1.1 Orders for Printed Products are accepted subject to customer’s acceptance of a variation of +/ – 10% in delivery quantity. Invoice will be amended accordingly.
ATAM will require a down payment of 50% or an amount to be agreed prior to any bespoke projects being undertaken
3.1 ATAM shall make all reasonable efforts to meet a “delivery date” but time shall not be of essence to the contract as any circumstances whatsoever may prevent, hinder or delay any delivery.
3.2 ATAM reserves the right to deliver by instalments. The buyer shall inspect all goods on delivery and unless the buyer takes the following actions the buyer will be deemed to have accepted the delivery in full contractual satisfaction of the order:
3.2.1 Buyer shall endorse carrier’s note appropriately.
3.2.2 Buyer shall advise ATAM immediately by telephone and confirm such call in writing to ATAM within two working days.
3.2.3 Buyer shall send full particulars of claim to ATAM in writing within 10 days after delivery.
3.3 In case of non-delivery of a consignment, the Buyer shall advise ATAM within 10 days after date of invoice.

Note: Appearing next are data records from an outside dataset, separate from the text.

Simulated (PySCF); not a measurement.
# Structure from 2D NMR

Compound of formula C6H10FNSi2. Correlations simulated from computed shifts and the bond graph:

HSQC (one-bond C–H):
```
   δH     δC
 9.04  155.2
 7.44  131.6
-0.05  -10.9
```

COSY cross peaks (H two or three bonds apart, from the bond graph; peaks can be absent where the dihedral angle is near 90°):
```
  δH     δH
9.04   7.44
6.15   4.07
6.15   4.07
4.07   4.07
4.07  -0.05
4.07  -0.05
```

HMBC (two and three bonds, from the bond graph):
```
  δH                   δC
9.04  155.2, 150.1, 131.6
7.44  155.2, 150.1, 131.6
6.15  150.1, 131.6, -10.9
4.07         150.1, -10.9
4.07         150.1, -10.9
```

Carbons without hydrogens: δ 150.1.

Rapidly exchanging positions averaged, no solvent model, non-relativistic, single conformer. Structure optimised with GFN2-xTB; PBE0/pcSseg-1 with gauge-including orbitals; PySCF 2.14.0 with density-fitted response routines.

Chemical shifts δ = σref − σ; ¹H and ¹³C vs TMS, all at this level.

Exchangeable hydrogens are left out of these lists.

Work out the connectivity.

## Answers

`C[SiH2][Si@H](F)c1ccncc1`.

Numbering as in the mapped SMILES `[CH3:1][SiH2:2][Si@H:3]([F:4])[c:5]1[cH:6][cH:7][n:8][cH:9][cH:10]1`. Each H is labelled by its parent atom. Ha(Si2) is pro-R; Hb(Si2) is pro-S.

3.4 The Buyer shall be bound to pay for all goods,not withstanding any alleged non-delivery or shortage of goods, if the foregoing conditions have not been complied with.
4. Force Majeure
If during the currency of any contract agreement or order entered into between ATAM and the customer, ATAM is delayed or hindered in or prevented from performing any or all of its obligations hereunder by war, road blocks, rail blocks, strikes (whether official or unofficial) lock out, picketing or blocking (secondary or otherwise) or any action which could reasonably be described as in the furtherance of or in any way related to an industrial dispute or grievance, riots, civil commotions, epidemic, fire, explosions, accident, flood, plant breakdown, or any other cause (whether or not of the same nature as the foregoing) beyond the reasonable control of ATAM then ATAM shall not in consequence thereof be under any liability in contract in relation to the contract agreement or order and ATAM may, if it deems so desirable, upon giving notice to the customer partially or wholly suspend deliveries of any goods or preferments of any works during the continuance of such causes and the delivery date or dates shall be correspondingly extended.
5. Title & Risk
5.1 The risk in the goods shall pass to the customer from the time when the goods are either:
5.1.1 Collected by the customer or his nominee or representative (which latter term shall include a carrier nominated by the customer) from ATAM or other premises or
5.1.2 Delivered to the customer’s premises or nominated delivery address.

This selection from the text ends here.